BBC Celebrates Female Talent With New ‘100 Women’ Season

BBC Celebrates Female Talent With New ‘100 Women’ Season

The BBC has launched its 100 Women season for 2017 with a unique celebration of female talent.

Now in its fifth year, the season is again leading the charge by challenging women across the world to solve four global problems.

Starting in October, ‘100 Women Challenge: Change is coming’ will be drawing on the world’s wealth of female talent across all spheres of modern life – from engineering to the creative industries, from sport to business – as four teams tackle everyday problems currently blighting women’s lives across the globe.

With help and inspiration from women who face these challenges daily, as well as star ambassadors and the BBC’s global audience, they will have a week to invent, develop and deliver a prototype. This could be a tech solution, product or campaign that tackles the issue.

The teams’ progress will be followed throughout each week on the BBC’s digital platforms. There will also be live shows marking the beginning and end of each project and content across all the BBC’s language services and its international TV news channel BBC World News.

Audience participation will be a cornerstone of the challenge. The teams will want to hear directly from women affected by the issues they are tackling and find out what solutions may have already been tried.

Viewers and listeners will be able to get involved in the challenge via social media with @BBC100Women and #100Women, online at www.bbc.com/100women  and through the live shows.

The 100 Women Challenge will begin in San Francisco, with the first team looking at breaking through the glass ceiling. The next team will be based in Delhi tackling female illiteracy, before the focus moves to Kenya, where a team in Nairobi will try to improve safety for women on public transport. And finally, for the fourth week, a team in Rio de Janeiro will take on sexism in sport.

But the 100 Women season would not be complete without the now famous 100 Women List. In 2016, it included singer-songwriter Alicia Keys; US gold medal winning gymnast, Simone Biles; French politician Rachida Dati and Chairman of Santander UK Baroness Shriti Vadera among others.

This year, the list will celebrate the women around the world trying to tackle the problems highlighted in the season. And in a new twist, while 60 women have already have been identified, the remaining 40 places will be filled by those who have supported, inspired and helped the teams on the ground over the course of the weeks.

They might be someone working on a solution on the other side of the world; the woman who suggested the piece of code; the woman who named the campaign; or the woman who, by courageously sharing her story, inspired the solution.
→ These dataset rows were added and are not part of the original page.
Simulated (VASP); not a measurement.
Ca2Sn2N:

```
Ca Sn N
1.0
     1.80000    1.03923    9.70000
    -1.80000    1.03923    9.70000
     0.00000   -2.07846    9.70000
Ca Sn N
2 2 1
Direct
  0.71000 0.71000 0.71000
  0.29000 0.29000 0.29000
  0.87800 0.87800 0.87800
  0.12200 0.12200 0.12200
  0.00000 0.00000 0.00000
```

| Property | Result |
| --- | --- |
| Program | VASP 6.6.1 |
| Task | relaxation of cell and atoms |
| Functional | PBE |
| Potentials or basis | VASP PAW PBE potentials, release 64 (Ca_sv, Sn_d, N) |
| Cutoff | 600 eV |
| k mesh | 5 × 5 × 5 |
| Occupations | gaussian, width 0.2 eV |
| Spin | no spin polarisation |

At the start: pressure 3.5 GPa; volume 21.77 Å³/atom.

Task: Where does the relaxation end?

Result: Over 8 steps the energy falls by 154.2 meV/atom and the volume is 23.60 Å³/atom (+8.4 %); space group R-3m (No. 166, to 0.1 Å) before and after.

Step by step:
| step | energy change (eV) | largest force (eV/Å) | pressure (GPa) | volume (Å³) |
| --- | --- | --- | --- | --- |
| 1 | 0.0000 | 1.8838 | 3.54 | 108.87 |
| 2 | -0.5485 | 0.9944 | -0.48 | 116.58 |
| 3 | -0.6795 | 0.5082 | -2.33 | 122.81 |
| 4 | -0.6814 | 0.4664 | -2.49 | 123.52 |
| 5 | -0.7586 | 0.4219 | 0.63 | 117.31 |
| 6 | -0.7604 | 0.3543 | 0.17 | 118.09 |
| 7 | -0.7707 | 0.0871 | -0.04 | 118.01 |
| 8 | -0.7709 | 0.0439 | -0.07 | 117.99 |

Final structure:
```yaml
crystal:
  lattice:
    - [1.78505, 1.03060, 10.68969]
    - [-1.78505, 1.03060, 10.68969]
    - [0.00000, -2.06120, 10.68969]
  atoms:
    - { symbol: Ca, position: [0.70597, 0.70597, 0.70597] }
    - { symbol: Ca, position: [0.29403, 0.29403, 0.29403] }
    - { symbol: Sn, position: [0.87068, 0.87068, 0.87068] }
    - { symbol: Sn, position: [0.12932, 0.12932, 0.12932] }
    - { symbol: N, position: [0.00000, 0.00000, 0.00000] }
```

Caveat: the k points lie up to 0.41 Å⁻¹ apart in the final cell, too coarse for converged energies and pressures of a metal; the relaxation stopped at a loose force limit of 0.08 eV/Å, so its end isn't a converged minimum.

Alongside the 100 Women Challenge, additional content will be broadcast throughout October and into the autumn across all the BBC’s language services and BBC World News, ranging from short form news reports to documentaries. There will also be a wealth of digital content on www.bbc.com/100women,  such as opinion pieces by leading experts, personal stories, infographics and films.

Launching the fifth season of 100 Women, World Service Groupdirector Francesca Unsworth said: “Since its launch in 2013, it’s been fantastic to see 100 Women go from strength to strength. It has developed a life of its own, giving women a voice and ensuring the issues they face are kept front of mind.

“It has been such a privilege for us to be able to tell the stories of so many inspirational individuals giving them the global recognition they deserve. This year we are taking the project a step further, challenging some of the world’s top female experts to help find solutions to problems holding back the women of today.

“It’s an exciting and unique way to celebrate the talents of women and develop the 100 Women legacy with the help of the BBC’s global audience of nearly 350 million people.”

Fiona Crack, editor of 100 Women, added: “The message we’ve heard loud and clear from women across our audiences is that they want action, that it’s not just talking about issues anymore – it’s doing something about them.

“In 2015, women hosted 150 debates in 10 languages and 30 countries. In 2016, people added 450 deserving but over-looked women to Wikipedia, and now in 2017 we’re taking it to a whole new level of participation.

“It’s going to be exciting but nerve-racking to see what these talented 100 will come up with and if they can pull it off in a month.”